I did not stop whining at my classmates that day. Whilst I was there Nahida's sister called me telling me that she's at the airport and that they're telling her that there's no flight to Beirut tomorrow as had thought my dad, but that there was one today. I explained to her that I wasn't home and that she should call Nahida to get through to my dad. Nahida and my dad were supposed to call me earlier that day to go visit the bank with them. That was another thing that was pissing me off that day.

I was pissed off and hungry. I went over to the nearest decent restaurant that also happens to be quite expensive at $20 a meal. The turkish-coffee guy at the door greeted me very warmly. I hadn't been there since the summer started. He assumed that I had a summer vacation abroad, I wish it were true. I wondered if I had ever tipped him, and if he was being extra nice to me for another tip.

It's always a bit weird going to that restaurant because I'm always the only one that's eating alone and leave as soon as I've finished eating. I've even got a little routine. They bring a bunch of mezzas to my table and I always the little plates that I finish. Whilst I was eating my dad called to tell me that he's leaving to the airport. Which of course sucked because I did want to greet him off, get him to write that e-mail with me so that he could stop badgering me about that girl in Canada and to listen and ask him more stuff about the farm.
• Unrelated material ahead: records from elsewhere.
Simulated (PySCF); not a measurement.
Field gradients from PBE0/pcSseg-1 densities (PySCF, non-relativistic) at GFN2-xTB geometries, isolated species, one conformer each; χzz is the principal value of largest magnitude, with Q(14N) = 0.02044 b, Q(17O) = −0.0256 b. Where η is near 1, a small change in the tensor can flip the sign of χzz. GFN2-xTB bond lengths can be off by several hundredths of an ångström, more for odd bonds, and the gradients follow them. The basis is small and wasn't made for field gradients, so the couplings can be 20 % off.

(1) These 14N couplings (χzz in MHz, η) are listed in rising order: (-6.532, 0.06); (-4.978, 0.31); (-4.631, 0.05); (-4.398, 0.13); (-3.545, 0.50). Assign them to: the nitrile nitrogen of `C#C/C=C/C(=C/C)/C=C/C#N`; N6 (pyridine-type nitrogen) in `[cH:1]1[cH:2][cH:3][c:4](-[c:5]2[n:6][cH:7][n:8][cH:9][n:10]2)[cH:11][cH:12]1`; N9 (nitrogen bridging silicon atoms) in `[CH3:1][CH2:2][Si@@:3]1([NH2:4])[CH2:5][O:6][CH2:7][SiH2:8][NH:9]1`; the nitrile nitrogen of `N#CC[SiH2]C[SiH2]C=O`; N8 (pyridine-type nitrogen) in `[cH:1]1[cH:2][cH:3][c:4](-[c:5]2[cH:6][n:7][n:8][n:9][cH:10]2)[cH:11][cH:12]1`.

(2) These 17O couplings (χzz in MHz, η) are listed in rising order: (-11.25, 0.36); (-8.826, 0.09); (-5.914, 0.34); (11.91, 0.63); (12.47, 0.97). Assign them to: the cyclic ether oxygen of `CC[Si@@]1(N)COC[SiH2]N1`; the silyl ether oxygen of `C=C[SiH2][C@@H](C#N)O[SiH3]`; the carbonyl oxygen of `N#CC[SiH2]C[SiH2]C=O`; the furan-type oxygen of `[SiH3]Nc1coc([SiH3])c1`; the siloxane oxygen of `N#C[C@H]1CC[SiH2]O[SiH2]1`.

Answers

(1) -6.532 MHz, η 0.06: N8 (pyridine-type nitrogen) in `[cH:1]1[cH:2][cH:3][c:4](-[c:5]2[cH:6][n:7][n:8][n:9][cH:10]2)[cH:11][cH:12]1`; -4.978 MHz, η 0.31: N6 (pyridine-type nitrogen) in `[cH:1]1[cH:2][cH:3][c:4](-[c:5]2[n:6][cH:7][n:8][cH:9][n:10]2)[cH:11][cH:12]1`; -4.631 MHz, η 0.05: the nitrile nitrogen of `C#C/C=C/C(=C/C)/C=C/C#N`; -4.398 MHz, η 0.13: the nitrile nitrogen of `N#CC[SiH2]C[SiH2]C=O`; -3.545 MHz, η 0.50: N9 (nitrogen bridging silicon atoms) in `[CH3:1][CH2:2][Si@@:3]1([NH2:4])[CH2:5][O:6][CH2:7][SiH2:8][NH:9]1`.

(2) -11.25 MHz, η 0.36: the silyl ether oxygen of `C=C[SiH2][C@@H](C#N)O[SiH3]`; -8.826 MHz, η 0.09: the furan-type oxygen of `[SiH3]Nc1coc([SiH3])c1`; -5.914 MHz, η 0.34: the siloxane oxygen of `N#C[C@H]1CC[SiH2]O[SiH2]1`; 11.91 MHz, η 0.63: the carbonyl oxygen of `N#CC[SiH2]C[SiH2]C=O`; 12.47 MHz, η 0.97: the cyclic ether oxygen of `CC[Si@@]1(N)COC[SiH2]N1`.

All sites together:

When I got home tired and disappointed, I called up Miz and Mos told them to come over and sleep over.

Monday, October 22, 2007

Silences In Between

Riding in a taxi on my way back from college today, I passed the one street where booze is sold abundantly regretting that I hadn't made any provisions for booze today. Today's my birthday and I'm spending it sober (Yes Tomas, I screwed big time). I'm handling it well, despite feeling a silent resentment for all the twists and turns that have led me up to this point and ending up the way I am. I'm not feeling as hungry as usual, haven't eaten much today.

Shady was the first to wish me happy birthday. It was four in the morning, and so she was the first. She surprised me because I had refused to tell her when my birthday was previously but she dug it out on a social networking site. At college, only four guys from my class showed up including me. Two of them bought me lunch as a birthday gift which was very nice of them. Whilst i was at college Zaif called me to wish me happy birthday as well as my mum. My dad's wife called too, but I had my phone on silent.

Dad just called me now, told me to save some of my birthday cake. Didn't make one yet. Told him that we're waiting for him to arrive. Which he is tomorrow. Despite my better judgment, I'm still not quite sure if it's worth asking for a new laptop. With my taking over the farm, I could just buy one and charge it as a farm expense. A new car perhaps? I'd rather wait till I graduate, but I'll throw the idea at him anyway.

Something odd has been happening recently. Men, grown up men, have been coming up to me to beg. Usually, it's just kids, old women, or the two combined. Yesterday morning, Miz dropped Mos and me off near the Sinak bridge on his way to college. After getting off the car, some really scruffy guy came up to me with his hand out to shake mine. And as it is a habit, I began to reach out but then realised that I don't know this guy and he's just going to waste my time to beg for some money, so I just ignored the guy and walked past him. The same thing happened with a much less scruffier guy the last time I was there a week ago.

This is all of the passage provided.